How much does that Second Job really Pay?
Many families are finding it more and more difficult to make ends meet each day, which has resulted in a number of individuals taking on second (or even third) jobs to ensure that they can keep meeting their monthly obligations. While it can seem like a good idea to have more than one job at a time, there are some aspects to consider beforehand.
Increased Mental and Physical Fatigue
Taking on a second job could result in you wearing yourself down mentally, emotionally and physically – far quicker than if you were only working at one job. While it may sometimes be possible to overcome these feelings after a while, it’s essential to evaluate your position every few months to determine whether the additional fatigue is worth what you’re being paid at the second job or not.

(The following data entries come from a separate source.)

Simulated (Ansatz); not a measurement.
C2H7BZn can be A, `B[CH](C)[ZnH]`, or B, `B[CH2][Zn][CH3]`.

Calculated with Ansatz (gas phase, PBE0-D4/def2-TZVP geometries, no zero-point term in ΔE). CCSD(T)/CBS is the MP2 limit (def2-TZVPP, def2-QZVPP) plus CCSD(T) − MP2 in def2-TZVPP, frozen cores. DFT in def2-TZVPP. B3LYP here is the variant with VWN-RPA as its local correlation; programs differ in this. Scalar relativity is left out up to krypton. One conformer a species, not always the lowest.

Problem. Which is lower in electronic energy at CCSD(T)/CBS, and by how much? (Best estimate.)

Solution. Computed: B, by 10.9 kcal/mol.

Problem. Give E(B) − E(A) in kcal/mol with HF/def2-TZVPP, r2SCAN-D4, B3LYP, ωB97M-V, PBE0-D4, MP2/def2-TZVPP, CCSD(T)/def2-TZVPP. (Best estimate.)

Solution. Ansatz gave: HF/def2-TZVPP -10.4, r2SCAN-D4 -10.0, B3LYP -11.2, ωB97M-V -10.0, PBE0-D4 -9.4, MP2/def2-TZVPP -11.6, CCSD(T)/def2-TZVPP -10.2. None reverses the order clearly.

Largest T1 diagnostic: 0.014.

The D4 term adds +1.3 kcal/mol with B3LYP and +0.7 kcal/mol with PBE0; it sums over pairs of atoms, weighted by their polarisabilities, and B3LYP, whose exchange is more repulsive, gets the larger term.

Less Focus on your Main JobMain
Another issues you may encounter when taking on a second job is that you won’t be able to give as much focus to your main job as you did before. Over time, this could become problematic, especially if the lack of focus prevents you from being able to perform, as you should.
Less Family Time
When taking on a second job, it not only means that you’ll be spending more hours working; you will unfortunately also be spending less valuable time with your family. While this may not seem important initially, young children can often become upset when they aren’t able to spend as much time with a parent as they did previously.
Take Additional Expenses into Consideration
Many individuals only see the initial amount of money they’ll be earning after taking on a second job. However, it’s essential to take additional expenses that will be incurred into consideration.
For instance, your gas bill will more than likely increase as a result of driving to and from your second job. You may be required to purchase uniform or other items that can only be used while working or even cover the cost of additional meals out while on the job.
Another expense that many parents forget to take into consideration when looking at taking on an additional job is that of childcare – especially if the second position is going to require night shift hours. Many sitters will charge higher than average rates for taking care of children during evening hours.
Before agreeing to take on that additional job, it’s essential to calculate how much of your extra earnings will be going towards job-related expenses. If you’re only going to be netting a dollar or two per hour after deductions, it will probably not be worth your while to take the position.
Another point to consider before taking on additional employment is taxes on the earnings from it. As such, it may be a good idea to chat to a professional financial advisor beforehand. They may be able to help you trim your existing budget in such a way that you won’t need to take on additional employment in order to make ends meet.